Reputation: 4239
I have written the following python code to parse a XML file with lxml. I am confused why it is returning a memory address but not the actual output height
in this case.
import pdb
from pprint import pprint
from lxml import etree
def main():
parser = etree.XMLParser(strip_cdata = False)
tree = etree.parse("xml.xml", parser)
string = etree.tostring(tree.getroot())
content = etree.fromstring(string)
bodies = content.findall('Body')
all_data = []
for body in bodies:
row = {}
height = body.findall('height')
row['height'] = height
all_data.append(row)
print all_data
pdb.set_trace()
The output that I got is:
[{'height': [<Element height at 0x11ac80830>]}]

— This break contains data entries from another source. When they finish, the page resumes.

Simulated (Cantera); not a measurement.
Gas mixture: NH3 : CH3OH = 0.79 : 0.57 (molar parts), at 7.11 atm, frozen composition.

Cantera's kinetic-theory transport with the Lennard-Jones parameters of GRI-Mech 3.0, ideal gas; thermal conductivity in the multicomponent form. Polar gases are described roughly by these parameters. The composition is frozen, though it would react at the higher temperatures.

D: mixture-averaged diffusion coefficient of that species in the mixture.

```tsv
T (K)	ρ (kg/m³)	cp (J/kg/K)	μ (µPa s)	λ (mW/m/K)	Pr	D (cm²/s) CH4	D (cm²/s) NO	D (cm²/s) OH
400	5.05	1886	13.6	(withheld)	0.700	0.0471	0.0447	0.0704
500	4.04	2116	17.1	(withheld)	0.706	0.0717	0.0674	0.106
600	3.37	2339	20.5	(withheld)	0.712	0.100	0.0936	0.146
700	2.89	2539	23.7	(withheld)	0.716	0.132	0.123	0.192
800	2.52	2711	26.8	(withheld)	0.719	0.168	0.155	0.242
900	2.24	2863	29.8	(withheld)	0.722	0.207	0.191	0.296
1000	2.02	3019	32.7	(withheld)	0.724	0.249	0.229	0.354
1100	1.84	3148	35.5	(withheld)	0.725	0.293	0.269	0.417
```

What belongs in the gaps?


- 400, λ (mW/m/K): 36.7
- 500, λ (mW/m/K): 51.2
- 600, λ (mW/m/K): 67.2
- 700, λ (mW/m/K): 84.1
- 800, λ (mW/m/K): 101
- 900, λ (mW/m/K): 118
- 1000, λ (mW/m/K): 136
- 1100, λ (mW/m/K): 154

whereas I expect a height of 178
.
The data within the xml file is:
<Bodies>
<Body>
<name><![CDATA[abc]]></name>
<body_name><![CDATA[asdjakhdas da sdasda sd]]></body_name>
<final_height><![CDATA[199]]></final_height>
<categories><![CDATA[a / b / c]]></categories>
<hand><![CDATA[asdkj]]></hand>
<height>178</height>
</Body>
<Bodies>
Upvotes: 0
Views: 892
Reputation: 295272
If you don't want to put the height element into your variable, but instead the text field it contains:
height = body.find('height')
row['height'] = float(height.text) if height else None
Note the use of find
as opposed to findall
-- findall
returns a list, whereas it sounds like you're expecting only a single value (and have no need to recurse).